Non-contiguous data handling, restructure for multiple transports

cwpearson commented 5 months ago

This is a big PR that does a lot of things that I felt were interrelated

Prepare for non-MPI "transports"

This is all modeled after Kokkos Core. Each transport will have its own subdirectory under src (like Kokkos' backends). The interface that each transport needs to implement is a struct. For example, Irecv, from KokkosComm_fwd.hpp:

template <KokkosView RecvView, KokkosExecutionSpace ExecSpace = Kokkos::DefaultExecutionSpace,
          Transport TRANSPORT = DefaultTransport>
struct Irecv;

Why a struct? Because in practice what this means is that the transport will have a partial specialization (not allowed for functions) that looks like this (from mpi/KokkosComm_mpi_irecv.hpp):

template <KokkosExecutionSpace ExecSpace, KokkosView RecvView>
struct Irecv<RecvView, ExecSpace, Mpi> { ... };

Where Mpi is a struct in the KokkosComm namespace, analogous to e.g. Kokkos::Cuda. A Serial transport would have a corresponding

template <KokkosExecutionSpace ExecSpace, KokkosView RecvView>
struct Irecv<RecvView, ExecSpace, Serial> { ... };

NCCL would have

template <KokkosExecutionSpace ExecSpace, KokkosView RecvView>
struct Irecv<RecvView, ExecSpace, NCCL> { ... };

and so on.

To support this, a lot of the include structure needs to be refined and adjusted to more closely match how Kokkos Core does it.

Future work:

[ ] can we have two enabled transports? If so, do we have a preferred and a fallback? Does choosing between them need to happen at runtime?
[ ] Convert the rest of our MPI APIs into this style.

Non-contiguous view handling in MPI

Now that we have a place to implement MPI-specific things, this is where we can do non-contiguous data handling strategies. Originally I thought this was orthogonal to the transport, but it is not - consider if we want to use MPI Derived Datatypes to handle non-contiguous data.

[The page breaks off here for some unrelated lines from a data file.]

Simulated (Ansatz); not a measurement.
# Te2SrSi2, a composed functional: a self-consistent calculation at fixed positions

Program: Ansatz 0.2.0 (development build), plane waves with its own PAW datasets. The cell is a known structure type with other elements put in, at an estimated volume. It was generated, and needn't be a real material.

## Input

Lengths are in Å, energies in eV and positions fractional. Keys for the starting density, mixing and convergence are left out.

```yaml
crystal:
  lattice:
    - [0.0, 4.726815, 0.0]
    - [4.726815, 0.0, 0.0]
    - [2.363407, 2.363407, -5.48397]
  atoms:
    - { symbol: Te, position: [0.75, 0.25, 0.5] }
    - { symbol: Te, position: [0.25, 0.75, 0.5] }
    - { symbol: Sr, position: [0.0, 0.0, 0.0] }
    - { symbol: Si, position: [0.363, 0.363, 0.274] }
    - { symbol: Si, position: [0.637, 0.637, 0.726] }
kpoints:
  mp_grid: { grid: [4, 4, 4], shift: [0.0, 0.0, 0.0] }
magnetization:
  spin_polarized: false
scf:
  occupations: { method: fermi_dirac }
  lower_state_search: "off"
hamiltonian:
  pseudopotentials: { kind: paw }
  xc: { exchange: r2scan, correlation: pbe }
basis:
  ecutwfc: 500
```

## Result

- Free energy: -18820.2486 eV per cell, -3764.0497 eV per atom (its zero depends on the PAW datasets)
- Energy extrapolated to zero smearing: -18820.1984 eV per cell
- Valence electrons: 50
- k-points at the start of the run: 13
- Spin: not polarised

The current implementation basically defines a sequence of seven "phases" to coordinate Kokkos execution space instances, MPI communicator, and associated non-contiguous data handling operations:

Five phases to get the communication posted

init_fence (optional fence before host-side calls)
allocations (optional allocations)
pre_copies (optional data copies)
pre_comm_fence (optional fence before host-side calls)
comm (actually make MPI calls)

Plus two more that happen after the communication has posted

wait (optional wait for MPI calls)
post-wait (optional operations after waits)

All MPI operations + non-contiguous data handling must be fit into these 7 phases.

Future work:

[ ] are these the right 7 phases? In any case, this is an implementation detail that can be changed.

Reduce fencing due to host-side MPI calls

One problem with a higher-level interface as we've started defining it today is that people want to do this:

Kokkos::parallel_for("fill send buffers", space, ...);
space.fence(); // just one fence
MPI_Isend(...);
MPI_Isend
MPI_Isend
...

However, our semantics say that the communication is ordered in the space, which means for non-host spaces we have to fence internally in our e.g. isend before we actually call MPI_Isend. So for us, we get some pointless fences

Kokkos::parallel_for("fill send buffers", space, ...);
KokkosComm::isend(space, ...); // implicit fence
KokkosComm::isend(space, ...); // implicit fence
KokkosComm::isend(space, ...); // implicit fence
...

This introduces a "plan" construct like this:

std::vector<KokkosComm::Req<>> reqs = KokkosComm::plan(space, comm, [=](KokkosComm::Handle<Space> &handle) {
    KokkosComm::isend(handle, xp1_s, get_rank(xp1, ry), 0);
    KokkosComm::isend(handle, xm1_s, get_rank(xm1, ry), 1);
    KokkosComm::isend(handle, yp1_s, get_rank(rx, yp1), 2);
    KokkosComm::isend(handle, ym1_s, get_rank(rx, ym1), 3);
  });

Now our pure KokkosComm APIs would take this handle argument, though which the implementation tells the plan function whether it needs fences, and how its operation is implemented in terms of the 7 phases. The plan looks at all of those and issues the minimal number of fences. This returns one KokkosCom::Req for each async operation in the lambda.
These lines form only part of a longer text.